But the West Seneca incident prompted the bishop to move Father White to St. Louis Church on Main Street, where he offered Masses and also worked as chaplain at a nursing home, Monsignor Cunningham said. St. Louis was chosen because it is a parish with a relatively small number of families with children and it is located directly across the street from the Chancery, he said.

Monsignor Cunningham's explanation of the events angered a Buffalo-area woman whose complaints about Father White in early 1993 finally resulted in his suspension.

The woman, mother of two boys who said they were abused by Father White in the 1980s while they were serving as altar boys at Annunciation Church, said the diocese only suspended Father White after she confronted Monsignor Cunningham with tape recordings of Father White talking with both her sons.

When she first contacted Monsignor Cunningham, he told her the diocese had no record of previous complaints about Father White, the woman said.
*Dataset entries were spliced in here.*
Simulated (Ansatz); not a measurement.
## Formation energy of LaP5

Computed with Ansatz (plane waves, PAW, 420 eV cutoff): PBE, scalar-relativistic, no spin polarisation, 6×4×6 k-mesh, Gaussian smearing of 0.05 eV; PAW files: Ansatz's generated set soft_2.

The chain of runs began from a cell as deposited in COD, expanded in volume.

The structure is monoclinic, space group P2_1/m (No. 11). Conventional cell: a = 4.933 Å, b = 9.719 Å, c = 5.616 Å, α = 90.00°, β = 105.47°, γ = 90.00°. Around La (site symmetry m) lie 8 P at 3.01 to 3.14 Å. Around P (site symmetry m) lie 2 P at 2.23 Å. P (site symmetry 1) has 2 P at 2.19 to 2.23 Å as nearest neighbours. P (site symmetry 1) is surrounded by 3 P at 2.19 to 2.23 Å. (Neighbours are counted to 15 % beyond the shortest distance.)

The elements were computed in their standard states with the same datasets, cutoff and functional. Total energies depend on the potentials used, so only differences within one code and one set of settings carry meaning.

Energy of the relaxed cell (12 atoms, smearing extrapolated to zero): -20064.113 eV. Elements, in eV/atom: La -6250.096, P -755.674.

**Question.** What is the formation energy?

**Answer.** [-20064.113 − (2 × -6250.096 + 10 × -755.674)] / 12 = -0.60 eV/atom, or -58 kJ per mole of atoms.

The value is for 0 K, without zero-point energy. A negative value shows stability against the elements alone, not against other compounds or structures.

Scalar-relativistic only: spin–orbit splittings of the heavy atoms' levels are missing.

"The diocese, from the bishop on down, lied to us," she said.

The woman said she believes the two former homicide detectives' statements about the Stanley Zamiela homicide case and wishes the diocese had acted 14 years earlier to suspend Father White.

"It makes me furious. If they (the Diocese) did what they should have done, my kids would be normal. They should have sent him away and left him away," the woman said. "They should have said, 'Everyone abused by Father White, come forward.' But they didn't. They covered it up and they still are covering it up."

The woman did acknowledge that the diocese has helped her two sons, who have had drug, alcohol and criminal problems. She estimated the diocese has spent $ 60,000 on counseling for them.

There is still another incident involving the priest. Father White's name cropped up in news reports in a mob-related fraud case in federal court in the early 1980s. Father White was not indicted, but federal prosecutors said he served as a director of Onyx Construction Corp., a firm that falsely listed itself as a minority contractor in an effort to win lucrative construction contracts on the Metro Rail line. Ronald Fino, a former Laborers Local 210 official who is now a mob informant for the FBI, pleaded guilty to fraud charges in the case, along with two other men.

"I was reading the newspaper reports on that Local 210 thing and was really surprised to see this guy (Father White) was still a priest," Skomski said. "I thought they would defrock him after what happened in that Zamiela case."

Only the Vatican in Rome can remove someone from the priesthood, and only with the priest's signature, Monsignor Cunningham said.

"Once a person is ordained as a priest, they're always a priest. It's an indelible mark, unless they are laicized," he said. He said the diocese cannot force someone to leave the priesthood.

"The action we have taken against Father White is the most severe action we can take," Monsignor Cunningham said.

"It's unlikely he'll ever function as a priest again, either here or in another diocese," he said.